One of the best things about Jackie Brown is that Tarantino puts his gifts to the service of the story and its characters, instead of the other way around. There are still Tarantino touches. A great scene between Ordell and one of his thugs Beaumont (Chris Tucker) is classic Tarantino when Ordell concocts an elaborate story with perfect details to convince Beaumont to get into the back of his car. We also see the classic snaking around of plot in the climactic scene at the mall, which we see from different characters’ perspectives. Probably the best Tarantino touch was when he changed the White Jackie Burke of Elmore Leonard’s Rum Punch into the Black Jackie Brown.
And what a fantastic choice that was, since it allowed him to cast the incomparable Pam Grier in the title role. Grier had made her name playing tough, sexy women in the Blaxploitation movies of the 70’s. She has a natural strength and charisma that comes out even when she is playing a character that life has taken a huge dump on. People who are familiar with her persona in those previous movies will feel the impact even more since it can be heartbreaking seeing someone so vibrant reduced to such a low position. Tarantino even gives us the audience surrogate in the wonderful Robert Forster, who is sweet on Jackie and clearly sees her as the fierce and beautiful woman she used to be and still believes she is.

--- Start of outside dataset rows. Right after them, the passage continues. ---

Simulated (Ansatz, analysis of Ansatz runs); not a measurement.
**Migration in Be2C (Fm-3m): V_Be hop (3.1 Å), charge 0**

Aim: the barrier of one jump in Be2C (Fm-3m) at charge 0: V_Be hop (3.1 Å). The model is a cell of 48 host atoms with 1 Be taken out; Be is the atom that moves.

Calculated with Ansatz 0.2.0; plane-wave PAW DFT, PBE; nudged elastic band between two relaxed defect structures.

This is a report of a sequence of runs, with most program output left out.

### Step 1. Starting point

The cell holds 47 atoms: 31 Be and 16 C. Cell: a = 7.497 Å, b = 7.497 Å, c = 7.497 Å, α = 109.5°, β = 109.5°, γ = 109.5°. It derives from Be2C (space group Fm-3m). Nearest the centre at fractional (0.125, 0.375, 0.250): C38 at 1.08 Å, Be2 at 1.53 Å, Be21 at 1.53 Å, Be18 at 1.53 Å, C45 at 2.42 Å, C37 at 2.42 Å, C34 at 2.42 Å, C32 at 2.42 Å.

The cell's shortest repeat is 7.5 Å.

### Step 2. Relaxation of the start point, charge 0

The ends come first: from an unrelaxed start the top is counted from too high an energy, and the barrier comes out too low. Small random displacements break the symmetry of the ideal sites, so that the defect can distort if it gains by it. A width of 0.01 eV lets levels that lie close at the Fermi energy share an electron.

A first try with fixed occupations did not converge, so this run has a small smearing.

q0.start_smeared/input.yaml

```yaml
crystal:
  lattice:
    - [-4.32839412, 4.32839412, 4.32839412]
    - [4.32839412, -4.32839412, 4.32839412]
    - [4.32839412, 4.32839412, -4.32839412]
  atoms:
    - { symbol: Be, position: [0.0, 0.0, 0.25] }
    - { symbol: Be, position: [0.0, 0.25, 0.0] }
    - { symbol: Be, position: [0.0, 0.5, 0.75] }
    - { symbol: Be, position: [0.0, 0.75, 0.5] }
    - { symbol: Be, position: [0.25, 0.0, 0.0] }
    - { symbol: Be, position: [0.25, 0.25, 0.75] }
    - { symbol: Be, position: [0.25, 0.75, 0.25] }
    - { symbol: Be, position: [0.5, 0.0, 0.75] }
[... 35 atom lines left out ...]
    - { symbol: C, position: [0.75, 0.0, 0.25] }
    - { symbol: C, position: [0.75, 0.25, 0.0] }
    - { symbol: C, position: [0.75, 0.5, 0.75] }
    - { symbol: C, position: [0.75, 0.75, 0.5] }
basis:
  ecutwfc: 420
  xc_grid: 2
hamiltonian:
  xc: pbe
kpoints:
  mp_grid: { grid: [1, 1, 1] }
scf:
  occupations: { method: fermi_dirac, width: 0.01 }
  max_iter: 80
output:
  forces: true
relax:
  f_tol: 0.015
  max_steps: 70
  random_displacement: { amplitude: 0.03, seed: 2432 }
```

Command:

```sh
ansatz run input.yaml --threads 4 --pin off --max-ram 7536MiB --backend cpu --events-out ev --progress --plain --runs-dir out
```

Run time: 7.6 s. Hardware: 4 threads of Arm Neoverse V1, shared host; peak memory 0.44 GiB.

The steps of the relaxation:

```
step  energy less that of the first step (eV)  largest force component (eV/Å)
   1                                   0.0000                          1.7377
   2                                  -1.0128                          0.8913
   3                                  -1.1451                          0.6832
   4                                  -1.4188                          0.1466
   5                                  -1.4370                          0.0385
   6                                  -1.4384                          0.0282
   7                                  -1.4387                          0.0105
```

Jackie Brown is well-aware of the image it presents, a seedy noir with questionable characters set in a landscape whose desolation borders on the existential. It both leans into this image, but distinguishes itself as well by avoiding the escapist fantasy that this film could have been. Forster’s character could easily have been a Tarantino surrogate and reached a romantic happy ending with Jackie. Instead, both characters are too old and too weary to play with illusions any more. (Young love is overexposed and overrated in films. I want to see more love between older, experienced people who have been around the block one too many times.) It is decisions like these that make Jackie Brown is Tarantino’s most mature and beautifully complex work, which is stunning since it was only this third feature length film. Nowadays, Tarantino seems content taking his genre exercises to their stylistic limit, and while those films can be brilliant, I still want to see him collaborate with someone who challenges him and gives him more structure as Elmore Leonard did with this film.